[antlr-interest] 'C' code generator and Unicode

Thu Jul 12 09:21:39 PDT 2007

Jim,

Thank you so much for the quick response. It's very nice to know when joining a new list that it's active.

I haven't digested all you said yet but I tried reading the file binary wise and passing in the UCS2 string. It looks a lot better but I guess I'm still doing something a little wrong. The output is this,

-memory-(1) : lexer error 3 :
        1:1: Tokens : ( CAP | LWR | WHITESPACE | BOTH | FULL | ALLUPPER | ALLLOW
ER | MIXED ); at offset 0, near char(0XFF) :
         ?T
FULL
ALLUPPER
ALLLOWER
MIXED

but I also get an assertion failure which I have to ignore twice to get the output. The assertion says
File: isctype.c Line: 56
Expression: (unsigned)(C+1) <= 256

My guess at the parser failure is that it dosen't like the BOM marker. Do you haddle the BOM or expect the order to be LE or BE?

Bob,

UCS2 (which is UTF16 without surrogate support basically) works fine, but instead of using the default input stream you need to name the 16 bit UCS2 version:

antlr3NewUCS2StringInPlaceStream() - In memory string

I have just noticed that I have not provided the equivalent function for files, so for the moment you will need to read it yourself and pass in  the pointer to the data.

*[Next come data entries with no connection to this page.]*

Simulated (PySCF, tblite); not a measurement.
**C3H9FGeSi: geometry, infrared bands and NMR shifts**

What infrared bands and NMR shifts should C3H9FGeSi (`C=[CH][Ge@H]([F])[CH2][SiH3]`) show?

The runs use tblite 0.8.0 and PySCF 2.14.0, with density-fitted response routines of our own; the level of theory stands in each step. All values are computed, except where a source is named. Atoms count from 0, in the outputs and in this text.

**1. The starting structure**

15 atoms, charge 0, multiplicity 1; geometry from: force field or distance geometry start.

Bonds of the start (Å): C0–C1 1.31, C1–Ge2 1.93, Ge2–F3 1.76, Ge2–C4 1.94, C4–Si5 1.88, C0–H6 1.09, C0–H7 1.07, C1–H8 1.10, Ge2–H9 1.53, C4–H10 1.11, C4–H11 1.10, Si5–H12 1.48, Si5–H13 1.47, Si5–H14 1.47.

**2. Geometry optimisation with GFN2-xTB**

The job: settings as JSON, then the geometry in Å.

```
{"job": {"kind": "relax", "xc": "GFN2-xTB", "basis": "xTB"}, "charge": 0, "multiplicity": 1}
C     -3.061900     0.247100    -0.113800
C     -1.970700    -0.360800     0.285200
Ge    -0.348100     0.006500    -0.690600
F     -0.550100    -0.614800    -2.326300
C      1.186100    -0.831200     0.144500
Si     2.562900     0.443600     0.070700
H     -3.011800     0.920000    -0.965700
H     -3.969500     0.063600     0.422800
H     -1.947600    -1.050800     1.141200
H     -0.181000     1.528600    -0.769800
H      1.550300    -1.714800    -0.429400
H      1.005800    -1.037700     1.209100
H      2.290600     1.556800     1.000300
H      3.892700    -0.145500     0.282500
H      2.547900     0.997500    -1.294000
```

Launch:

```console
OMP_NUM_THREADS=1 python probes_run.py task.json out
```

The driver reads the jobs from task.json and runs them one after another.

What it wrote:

I have not provided UTF32 input streams, but this is just a matter of copying the code for UCS2 and changing the casts from {p}ANTLR3_UINT16 to {p}ANTLR3_UINT32.

Input streams for handling UTF-8 and UTF-16 with surrogates are a ways down the line from me typing fingers as there is a lot to do, but there is not a great deal of work here as the mark() an rewind() calls are set up to keep the absolute pointer rather than the character position for such streams.

Finally, not that the input stream is the only difference in the function, so a lexer/parser will work the same with any input stream at all because internally it uses UTF32. So, change the stream you create and otherwise use it exactly the same as your ASCII stream. 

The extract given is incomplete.